“greedy for life”

Eddie Mae HolmesI met the incomparable Eddie Mae Holmes, a barber in Richmond, California, through my friend Silver Rose. So I followed right up on her email suggestion to get in touch with a psychotherapist-turned-filmmaker named Laurie Schur. Schur is at work on a documentary called “The Beauty of Aging” about women 80 and up who’ve aged well.  Schur’s engaging short, “Greedy for Life,” highlights two of them.

Lavada Campbell and Shirley Windward are indeed beautiful, but I like the title “Greedy for Life” better than the anodyne “Beauty of Aging.” It strikes at the heart of the matter: that great old age and enormous appetite can and do coexist. The variable is personality, not age or circumstance.  Our preconceptions about what makes another person’s life worth living are deeply subjective and deeply held, though often deeply flawed — a seductive point of view dubbed “the psychologist’s fallacy” by William James in the 19th century.

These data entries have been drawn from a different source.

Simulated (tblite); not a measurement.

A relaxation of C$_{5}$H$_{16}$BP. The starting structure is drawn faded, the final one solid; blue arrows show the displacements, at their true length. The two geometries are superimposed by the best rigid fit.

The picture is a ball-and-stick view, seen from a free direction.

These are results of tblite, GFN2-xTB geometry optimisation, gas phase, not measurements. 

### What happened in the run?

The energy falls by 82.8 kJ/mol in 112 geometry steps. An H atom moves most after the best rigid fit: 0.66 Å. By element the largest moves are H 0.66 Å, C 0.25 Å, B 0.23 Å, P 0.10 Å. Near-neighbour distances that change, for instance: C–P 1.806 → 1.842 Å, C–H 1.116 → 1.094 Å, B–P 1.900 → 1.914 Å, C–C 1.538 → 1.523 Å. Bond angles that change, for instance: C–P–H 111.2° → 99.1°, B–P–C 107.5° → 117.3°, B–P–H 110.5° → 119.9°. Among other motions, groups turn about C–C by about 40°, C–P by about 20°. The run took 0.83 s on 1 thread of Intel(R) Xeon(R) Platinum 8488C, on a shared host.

Curious about what we might have in common, I asked Schur what had drawn her to this subject. After working on a PBS series about centenarians, she’d been struck by a newspaper article about a woman in her late 80’s who’d decided to do stand-up comedy in LA.  “My initial intention was to do a film about outrageous older people,” Schur explained over the phone from Los Angeles. But the project kept shifting as it came into focus. Her mother, who’d died, unhappy, at 64, kept coming to mind. Pushing 60 herself, Schur began telling people that “I was looking for women who are living not only longer but better and happier lives than my mother. I don’t think I was conscious of it initially.” She initially planned to film women aged 60 and up, “but all my referrals were for people 80 and over. So I switched. I think I’m meant to do a film on the next age: 80, 90, 100.”  

I was expecting parallels to my own quest, but not such distinct ones. I suspect that “outrageous older people” was Schur’s non-threatening passport into the scary territory of old age, the way “older people who work” was mine. My mother was terrified of immobility and old age, and I’m very conscious of wanting to do it differently. Like me, Schur had no idea how compelling her subject would become, saying, “It kind of crept up on me.”  And she, too, is realizing that the central story is her own.  In her latest newsletter, she writes, “I am making a new trailer for the film that will reflect the new direction of the story to include my personal journey to find these wonderful women and the lessons they have to teach about aging well.”